The €28m bill racked up on pay, allowances and expenses for our city and county councillors last year might not seem a lot in the grand scheme of things.

But at a time when every penny counts, spending money on foreign junkets doesn't send out the right signal.

It's all about perception. No matter how much work these unsung heroes supposedly do, the fact that some travelled to more than 24 countries over the course of last year shows how out of touch they are.

Little has changed in the six years since the Irish Independent first began highlighting the issue of generous, often unvouched, payments made to our 883 part-time city and county councillors.

Granted, their salaries have slightly reduced in that time, while upper limits have been placed on how much can be spent on conferences.

But every year, without fail, there are examples of spending that raise an eyebrow and suggest that local democracy needs the equivalent of the troika to go in and make some changes.

The payments outlined in the Irish Independent today cover all of 2011 -- the same year we learnt we would have to pay a €100 household charge to shore up councils' creaking coffers and protect local services.

There's no doubt that some of that money will be funnelled into further payments to our elected representatives.

It's hard not to be cynical about a system that sees fit to pay for websites, foreign travel and week-long conference junkets at home at a time when the country is on its knees.

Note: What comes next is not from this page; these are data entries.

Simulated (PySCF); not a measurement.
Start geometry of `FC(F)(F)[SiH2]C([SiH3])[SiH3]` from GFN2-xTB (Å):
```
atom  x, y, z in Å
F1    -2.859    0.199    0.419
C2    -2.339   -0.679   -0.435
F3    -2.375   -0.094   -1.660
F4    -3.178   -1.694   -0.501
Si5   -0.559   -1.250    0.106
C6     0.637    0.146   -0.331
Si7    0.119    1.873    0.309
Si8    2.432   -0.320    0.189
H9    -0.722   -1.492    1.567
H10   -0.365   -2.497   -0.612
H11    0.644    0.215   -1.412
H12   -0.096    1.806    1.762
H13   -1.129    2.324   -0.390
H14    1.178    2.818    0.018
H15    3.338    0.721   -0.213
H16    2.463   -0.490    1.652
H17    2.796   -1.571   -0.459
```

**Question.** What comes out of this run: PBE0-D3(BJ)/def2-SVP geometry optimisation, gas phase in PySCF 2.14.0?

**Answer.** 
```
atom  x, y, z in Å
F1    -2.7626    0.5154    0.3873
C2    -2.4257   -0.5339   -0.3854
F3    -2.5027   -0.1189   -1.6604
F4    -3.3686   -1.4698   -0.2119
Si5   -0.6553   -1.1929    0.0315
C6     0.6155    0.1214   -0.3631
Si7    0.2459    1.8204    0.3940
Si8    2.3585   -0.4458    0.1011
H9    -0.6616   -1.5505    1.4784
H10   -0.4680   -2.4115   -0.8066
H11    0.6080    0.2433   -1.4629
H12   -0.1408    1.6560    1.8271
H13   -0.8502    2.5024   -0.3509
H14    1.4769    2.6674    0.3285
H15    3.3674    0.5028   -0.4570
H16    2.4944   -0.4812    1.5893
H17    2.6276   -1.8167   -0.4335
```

This nonsense makes it near-impossible for genuine local representatives, of which there are many, to combat the cynicism around local politics.

One such politician spoke to this newspaper, on condition of anonymity, about the abuse of the system.

They cited examples of colleagues signing into conferences to claim their expenses, but not staying.

Others were driving to far corners of the country to claim the mileage, having a cup of tea and returning home.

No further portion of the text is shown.